Financial Statement/Fashion Statement pix
For the Royal Bank of Scotland's Houston office, DMJM Rottet put on the plaid
Edie Cohen -- Interior Design, 10/1/2005 12:00:00 AM
It's a long way from 18th-century Edinburgh to the tallest building in Texas. But after almost two decades on the 60th floor of a Pei Cobb Freed & Partners tower in downtown Houston, the Royal Bank of Scotland felt at home there. When expansion called for a move, executives jumped at the chance to lease 13,000 square feet right upstairs on 65. Then DMJM Rottet jumped in with a design that riffs on the ancestral kilt—while adhering to the firm's own modern lineage.
"It had to be inspiring for both employees and guests," principal Lauren Rottet says. A tall order for a standard space with a low ceiling. In addition, the floor plate has a chamfered edge at the southwest window wall, producing terrific views but a strange geometry.
To handle the situation, Rottet and senior associate Kelie Mayfield devised a plan for two office wings that meet in the center, at a 4,000-square-foot communal area that consolidates reception, conference rooms, and an entertainment zone. "We broke with a formal plan and put everything that would be exposed up front," Rottet explains. This "collaborative box," as she calls it, takes the form of a rotated square. Planes of glass, birch, and white drywall define boundaries while leaving sight lines to the southwest windows uninterrupted. Public spaces, not private offices, get the money views.
Planning was one way to increase perceived scale. Interior building was a second: The ceiling looks higher when punched with fluorescent-lit rectangular cutouts. A third involved materials, in particular a striking gray-striped marble, a charcoal-colored limestone, and a figured birch burl. All wrap and fold to blur distinctions between floor, walls, ceiling, and furniture. "Materials were part of the architecture instead of being applied afterward," Rottet says. "Even though there's a lot of pattern, it's not just decorative."
She makes her point starting with reception's waiting area. Leave it to this ever-stylish architect to find an Italian marble called Chinchilla Mink—and use it for the floor and a built-in bench that's a seamless extension of the ground plane. She and Mayfield also interpreted the marble's pronounced pattern in wool for a carpet inset right below. (Instead of gray, the carpet's stripes are the royal blue of the RBS logo.)
Like the bench, the reception desk seems to grow out of the floor—only here the flooring has shifted to limestone. Separating this weighty base from a solid-surface transaction counter, a birch accent strip ties in with the birch that panels the walls and lines the ceiling cutouts.

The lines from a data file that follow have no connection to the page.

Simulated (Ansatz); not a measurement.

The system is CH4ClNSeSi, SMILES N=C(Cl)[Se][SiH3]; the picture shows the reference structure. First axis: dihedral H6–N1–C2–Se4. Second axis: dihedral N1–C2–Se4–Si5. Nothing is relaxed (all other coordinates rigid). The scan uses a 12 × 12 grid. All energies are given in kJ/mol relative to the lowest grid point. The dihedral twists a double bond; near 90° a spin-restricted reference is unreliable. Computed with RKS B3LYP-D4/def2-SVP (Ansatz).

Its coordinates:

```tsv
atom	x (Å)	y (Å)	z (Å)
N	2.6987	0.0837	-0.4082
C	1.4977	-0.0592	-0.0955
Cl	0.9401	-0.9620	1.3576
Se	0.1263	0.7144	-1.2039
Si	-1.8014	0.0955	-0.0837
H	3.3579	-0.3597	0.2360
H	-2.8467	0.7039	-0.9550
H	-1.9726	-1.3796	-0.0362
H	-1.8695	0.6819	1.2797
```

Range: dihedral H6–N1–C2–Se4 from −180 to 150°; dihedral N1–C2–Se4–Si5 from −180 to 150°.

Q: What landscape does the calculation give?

Running side by side, the swaths of limestone and marble flooring extend to the windows, passing between the two conference rooms along the way. The main differences between the rooms are size and doors: sliding glass for the smaller and pivoting birch for the larger. But both are furnished with chairs by Charles and Ray Eames and 'a custom table topped in that same striped marble.
The marble plays perhaps its strongest role in the window-hugging entertainment zone. Again, marble flooring wraps upward to form a bench. Rottet used marble for the side and counter of the bar, too. It's lined with Stefano Giovannoni's Bombo stools, front-row seats for a view that stretches to the end of Texas.
On top of the bar sits a sculpture by James Surls, a botanical form abstracted in bronze and stainless steel. Rottet collects contemporary paintings and sculpture herself, and she was thrilled that the RBS project encompassed a separate art budget. She and Mayfield collaborated with two Houston galleries to acquire work primarily by local artists who, Rottet notes, "work with pattern and precision."
As if the office didn't abound with enough pattern already, employees add a layer of their own at the annual Robert Burns night, celebrated around the time of the poet's birthday in January. The men wear kilts, the women down whiskey, and a few brave souls sample the haggis. All that's missing is the Scottish brogues.